The Others
It has spooky atmosphere, a wicked twist of an ending and an ice-cold grabber of a performance by Nicole Kidman as Grace, a mother who isolates her two children in a Victorian mansion on the British isle of Jersey near the end of World War II. Grace, who fears her husband (Christopher Eccleston) has died in battle, keeps her two kids — Anne (Alakina Mann) and Nicholas (James Bentley) — in the dark. Literally. She tells the new housekeeper (the expert Fionnula Flanagan) that daylight will cause fits in Anne and Nicholas. Curtains must always be drawn and doors firmly locked. Then the noises start, and the visions and the strange voices.

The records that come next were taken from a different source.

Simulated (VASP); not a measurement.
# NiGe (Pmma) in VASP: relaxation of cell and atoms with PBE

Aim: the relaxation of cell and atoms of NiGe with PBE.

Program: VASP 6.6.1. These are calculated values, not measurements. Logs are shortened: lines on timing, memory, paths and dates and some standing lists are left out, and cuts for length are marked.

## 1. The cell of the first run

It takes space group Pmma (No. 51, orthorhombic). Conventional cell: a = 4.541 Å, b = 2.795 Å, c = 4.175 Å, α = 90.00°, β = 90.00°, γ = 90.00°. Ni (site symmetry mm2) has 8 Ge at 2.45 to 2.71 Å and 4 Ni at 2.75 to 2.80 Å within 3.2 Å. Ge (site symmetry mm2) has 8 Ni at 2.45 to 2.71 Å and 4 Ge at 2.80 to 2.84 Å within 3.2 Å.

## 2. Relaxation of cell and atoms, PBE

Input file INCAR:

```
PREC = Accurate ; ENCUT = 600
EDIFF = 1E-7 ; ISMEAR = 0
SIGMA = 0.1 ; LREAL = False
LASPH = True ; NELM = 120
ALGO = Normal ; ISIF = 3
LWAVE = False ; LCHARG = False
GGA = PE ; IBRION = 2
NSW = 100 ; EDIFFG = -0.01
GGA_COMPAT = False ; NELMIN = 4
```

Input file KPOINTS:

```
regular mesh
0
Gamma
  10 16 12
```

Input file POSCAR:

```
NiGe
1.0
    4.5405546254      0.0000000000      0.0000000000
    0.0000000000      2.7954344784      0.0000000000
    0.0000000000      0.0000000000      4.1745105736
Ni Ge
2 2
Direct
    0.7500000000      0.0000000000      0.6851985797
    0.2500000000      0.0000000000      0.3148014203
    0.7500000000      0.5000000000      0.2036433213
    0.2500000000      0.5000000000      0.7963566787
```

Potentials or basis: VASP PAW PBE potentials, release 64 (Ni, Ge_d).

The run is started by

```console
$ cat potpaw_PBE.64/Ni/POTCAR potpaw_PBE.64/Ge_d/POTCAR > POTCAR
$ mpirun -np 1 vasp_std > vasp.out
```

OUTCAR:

No fair revealing more plot details. But you should know that The Others is the American feature debut of the gifted young Spanish director Alejandro Amenebar, whose 1998 film, Open Your Eyes, has been remade as Vanilla Sky (due December 14th) by director Cameron Crowe and stars Tom Cruise, who served as co-producer on The Others before his marriage to Kidman went kaput. It’s not hard to see what Cruise sees in Amenebar — this is a filmmaker who knows how to hold an audience with artful stealth. Only some bumpy, arid passages in the script keep The Others out of the master class occupied by the likes of The Sixth Sense and, my favorite, 1961’s The Innocents, based on Henry James’ The Turn of the Screw. When it comes to turning the screws of psychological terror, Amenebar is an expert technician.